If you go back or remember the abstract where it writes that white participants displayed more hostile thoughts playing as a black character than a white character. This is based on cultural stereotyping of blacks being attributed to traits like aggression, hostility, criminality and such. In effect, white participants are acting out as a black player or character (from their own knowledge base, of course). This doesn’t mean that the white players are racist, well not openly or consciously. The authors explained that simply knowing these cultural stereotypes, especially if they’re salient and controlling for racial prejudice, and a mere exposure of a black person or anything (symbols) related to blacks can automatically trigger these stereotypes. You can thank generations of racial prejudice, lack of direct interracial contact, repeated media exposure of stereotypes, and confirmation bias among other things.
As for African-Americans about their views of these stereotypes, they obviously don’t endorse them, they’re less likely to think or behave in ways consistent to these stereotypes. Some even try not to act out these stereotypes in fear of reinforcing them.
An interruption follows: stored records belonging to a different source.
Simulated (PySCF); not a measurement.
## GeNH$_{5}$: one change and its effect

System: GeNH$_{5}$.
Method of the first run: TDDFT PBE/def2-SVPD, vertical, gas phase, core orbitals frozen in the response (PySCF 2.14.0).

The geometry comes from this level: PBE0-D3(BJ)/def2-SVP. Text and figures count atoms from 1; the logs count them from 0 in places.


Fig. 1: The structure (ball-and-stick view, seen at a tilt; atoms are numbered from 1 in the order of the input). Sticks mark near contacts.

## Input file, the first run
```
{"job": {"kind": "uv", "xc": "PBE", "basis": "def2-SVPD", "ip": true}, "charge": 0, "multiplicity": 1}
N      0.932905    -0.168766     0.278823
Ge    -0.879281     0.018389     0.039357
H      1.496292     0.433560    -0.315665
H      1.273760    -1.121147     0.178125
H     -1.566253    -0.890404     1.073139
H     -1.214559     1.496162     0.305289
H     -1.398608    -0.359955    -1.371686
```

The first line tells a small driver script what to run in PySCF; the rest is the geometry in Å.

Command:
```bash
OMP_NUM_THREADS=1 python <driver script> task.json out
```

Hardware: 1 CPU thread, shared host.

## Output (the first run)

Participants: 178 undergraduates from what I guessing is a university in Ohio. Average age is 22 (SD = 3.90), equal gender ratio. Participants who identified themselves as Black (n = 95) and white (n = 83) were included in the analysis. Participants were recruited from a 10$ reward or extra course credit, the usual.
Aggressive thoughts: the word completion task, a fill in the blanks of a word. There are 98 words and participants are given 3 minutes to complete as many as possible. These words can completed and coded either as neutral, aggressive, ambiguous or nonword. Now remember this measures only aggressive thoughts, not behaviours.
Identification: four item answered on a scale of 7. The four item asked the character’s similarity to the participant based on cultural background, appearance, basic values and how strongly one identifies with the character.
Video game experience: Participants are asked to list their five favourite games and rated them on various dimensions, like violent content and such.
Video game used: Unreal Tournament: Game of the Year Edition. Dr. Eastin’s game of choice, given his previous studies it’s not surprising. Participants play on a map where there’s a central mirrored column, this column is designed to allow participants to see their avatars’ physical appearance, in this case, skin colour (black or white). This study does not address any black characters (i.e. speaking role or active in narratives), since this could change the player’s behaviours or perception of the character. For example, Louis from Left 4 Dead. So you could say that participants are playing black action figures and anything that would prime stereotypes would be based on the physical traits of the avatar.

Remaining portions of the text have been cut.